“TV – THAT’S WHERE MOVIES GO WHEN THEY DIE:” Rewatching the First Televised Oscars.
One decision the AMPAS board of 1953 did not have to anguish over was the selection of the host: the availability of stand-up comedian and radio and film superstar Bob Hope made life easy. The most versatile, reliable, and motor-mouthed MC of the mid-twentieth century, especially when his writers were waiting in the wings, Hope had first hosted the ceremonies in 1940 when Gone With the Wind took home eight Oscars (“What a wonderful thing — this benefit for David Selznick!”) and he would perform the duty 13 times in all, up until 1978.
The minute Hope walks to the podium he owns the room. His cascade of non-stop punchlines taps two main veins: side-eyed swipes at television (“Jack Warner still refers to TV as that furniture that stares back”) and the long-running gag about his unrequited Oscar-love. (“I like to be here just in case. You can never tell — one year there might be one left over.”) For viewers under a certain age, Hope’s topical humor may require a footnote. “Don’t glare at me, you melted-down Stevenson button!” he snaps at the shelf of Oscars stage left. When actor Ray Milland walks off stage, he muses, “I wonder if he ever redeemed his typewriter.” An evergreen joke that cuts both ways gets the biggest laugh of the night: “TV — that’s where movies go when they die.”
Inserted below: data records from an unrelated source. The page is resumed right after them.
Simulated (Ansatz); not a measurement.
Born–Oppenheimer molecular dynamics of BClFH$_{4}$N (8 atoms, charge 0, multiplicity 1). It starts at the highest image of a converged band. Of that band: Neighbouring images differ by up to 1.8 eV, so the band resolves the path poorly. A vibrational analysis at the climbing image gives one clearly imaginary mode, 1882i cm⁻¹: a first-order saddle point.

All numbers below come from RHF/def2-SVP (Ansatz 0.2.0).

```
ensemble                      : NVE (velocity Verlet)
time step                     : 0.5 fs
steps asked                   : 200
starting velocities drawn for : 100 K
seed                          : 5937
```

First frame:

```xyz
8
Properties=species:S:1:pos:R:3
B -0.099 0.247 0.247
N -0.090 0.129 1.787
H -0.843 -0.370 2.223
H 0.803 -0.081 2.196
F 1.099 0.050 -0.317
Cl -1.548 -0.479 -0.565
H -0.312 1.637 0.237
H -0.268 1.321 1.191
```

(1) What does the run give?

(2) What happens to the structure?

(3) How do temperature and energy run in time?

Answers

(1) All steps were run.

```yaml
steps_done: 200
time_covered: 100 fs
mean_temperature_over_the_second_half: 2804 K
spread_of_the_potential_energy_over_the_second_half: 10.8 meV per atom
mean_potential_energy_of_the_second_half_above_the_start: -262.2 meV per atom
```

In the 1998 A&E documentary version of Neal Gabler’s excellent 1989 book, An Empire of their Own: How the Jews Invented Hollywood, the narrator (actor R.H. Thomson) notes that after being unable to break the monopoly that east coast-based Thomas Edison had on moviemaking at the start of the 20th century, the largely Jewish immigrants who created what we now call Hollywood went west, both for the excellent weather that allowed them to film outdoors throughout most of the year, and for the freedom to build, as Gabler dubbed it in his title, “An Empire of their Own,” far from Edison’s (often anti-Semitic) control. Eventually, with 75 percent of the public going to the movies at least once a week between the wars:
Actors became the gods and goddesses of the new American religion. And where there are new gods, there must be new idols. So the studio heads began a movie guild with the lofty title of the Academy of Motion Picture Arts and Sciences. It was [MGM’s Louis B.] Mayer’s brilliant idea [in 1929] to create the Oscars, where the movie moguls could honor themselves by giving each other awards. In this way, they went from being a group of immigrant Jews, to award-winning American producers.
Not to mention, as one biographer quoted Mayer, “I found that the best way to handle [filmmakers] was to hang medals all over them. […] If I got them cups and awards they’d kill themselves to produce what I wanted. That’s why the Academy Award was created.”